Transition Kensal to Kilburn, is a well established eco-minded community group. Below report from Michael Stewart

Summary: more fruit picked (2.5 tons locally), more people leading harvests, more local charities sharing our fruit, more harvesting groups starting, planted 45 apple trees, working in South Kilburn and using the juice press much more.

Looking ahead to next year, we’ll have a social event in the new year and also a meeting to plan what we want to do next year. 

Fuller report 

This year 43 of us picked 1.5 tons of mostly pears and apples on 34 picks, compared with 936kg last year. Loquats were a new fruit and we hope to still pick medlars. Our sister group in Mapesbury harvested over a ton making a total of 2.5 tons! 

Because fruit ripened before schools opened we put more effort into finding different organisations to give fruit away to. Most of these work around mental health and learning disabilities eg Brent MIND, Kids Company, Brent Centre for Young People, a day centre on Shoot-Up Hill and PIP. Several groups took part or want to harvest with us and that was a highlight. For example, PIP, a learning disability charity for older teenagers harvested with us and then made chutney to sell at Maida Hill market. Our fruit also went to Rubies in the Rubble in Kings X, a social enterprise that employs marginalised people to make chutney, and two Jewish New Year celebrations.
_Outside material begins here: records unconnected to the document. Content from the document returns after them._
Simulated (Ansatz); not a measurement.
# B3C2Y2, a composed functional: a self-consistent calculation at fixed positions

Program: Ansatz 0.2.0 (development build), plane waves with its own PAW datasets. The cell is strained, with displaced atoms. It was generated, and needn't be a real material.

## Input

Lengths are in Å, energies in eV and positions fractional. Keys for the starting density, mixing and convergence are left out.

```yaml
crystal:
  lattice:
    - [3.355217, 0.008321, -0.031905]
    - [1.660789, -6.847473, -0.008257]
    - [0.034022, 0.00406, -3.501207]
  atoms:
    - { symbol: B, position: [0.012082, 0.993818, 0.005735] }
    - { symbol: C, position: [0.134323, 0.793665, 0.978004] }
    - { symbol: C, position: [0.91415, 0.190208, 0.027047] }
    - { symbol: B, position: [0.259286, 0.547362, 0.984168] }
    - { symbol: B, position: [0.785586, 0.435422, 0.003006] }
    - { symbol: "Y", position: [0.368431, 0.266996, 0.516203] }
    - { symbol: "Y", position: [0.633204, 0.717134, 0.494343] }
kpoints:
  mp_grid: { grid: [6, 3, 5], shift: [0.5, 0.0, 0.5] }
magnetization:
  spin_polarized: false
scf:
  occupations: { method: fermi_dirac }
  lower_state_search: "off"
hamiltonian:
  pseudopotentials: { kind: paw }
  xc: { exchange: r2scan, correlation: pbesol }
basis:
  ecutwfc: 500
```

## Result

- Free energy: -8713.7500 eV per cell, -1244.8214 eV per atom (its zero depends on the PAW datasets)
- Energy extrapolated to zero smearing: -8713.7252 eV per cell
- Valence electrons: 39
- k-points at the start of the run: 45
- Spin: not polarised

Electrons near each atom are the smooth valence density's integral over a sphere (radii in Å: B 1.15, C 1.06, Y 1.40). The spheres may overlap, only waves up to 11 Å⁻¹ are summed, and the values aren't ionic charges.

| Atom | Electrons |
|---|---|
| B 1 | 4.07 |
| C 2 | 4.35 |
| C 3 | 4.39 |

We held 3 jam and chutney workshops for about 20 people in a local school making about 120 jars. They were popular and enjoyed if long days. Thanks to Marjory Fraser, Janet Cummins and Jon Daniels for leading these. We also had a publicity push for finding local jam and chutney makers aiming to create a virtual jam factory but not many people took this up.

Even better than picking all the fruit ourselves is helping others to do so. We lent the picking tool out more through the library in Queens Park (7 times) and by word of mouth (5 times). The fruit press was very well used this year – 10 times in all, 5 by ourselves and 5 by 3 organisations including schools. We got very good feedback from that.

Pruning training was popular in the winter again with 12 people trained here and another 12 in neighbouring Mapesbury. Thanks to Laurence Usherwood, Brent Council’s Tree Officer.

A highlight of the year was planting 45 dwarf apple trees in a group of town houses on South Kilburn housing estate. I was surprised by the high level of interest in fruit trees. Even though these houses have very small and often paved gardens 44 out of 66 eligible properties took up the offer. Also on this estate we harvested and made juice from a large apple tree with the local residents group, Friends of Chippenham Gardens. We also finally harvested crab apples from nearby streets, picking 70kg of an estimated 750kg. We made jelly and gave some to the houses facing the trees.

Another highlight was making apple juice outside Argos on Kilburn High Road, which was very popular with passers by. This and a lot of our other activities were covered by the very supportive Kilburn Times. Together with the activities in South Kilburn we’ve now covered every part of our patch including the less leafy areas.

This year 3 other people led harvests, following a training session – thanks to Marjory, Matthew and Sanchia. I was very encouraged by that and would like it to increase again next year. For the group to be sustainable we need to continue to spread the organising and leading.

We have helped with a few picks in neighbouring Willesden, who have started a Transition group this year and are storing apples to make into a hot punch for the ‘Willesden Green Wassail’ in the new year – a local event now in its third year. 2012’s is at Willesden Green station at 2.15pm on Sunday January 22nd. We’re also helping possible harvesting groups start in Cricklewood.

We’re deliberately not promoting the scheme too widely to match what we can pick but still had to turn a few more trees down this year. We got some great photos this year from the wonderful Jonathan Goldberg  and were also filmed. At times we had more camera people than harvesters!

Possibilities for next year include creating sub-groups; making cider with a local pub, increase contacts with schools; try to distribute through charity shops; maybe focus more on raising awareness of fruit waste; get designed signs and publicity material such as photos on a banner; promote picks for people who’ve never picked with us before; involve circus performers to climb trees.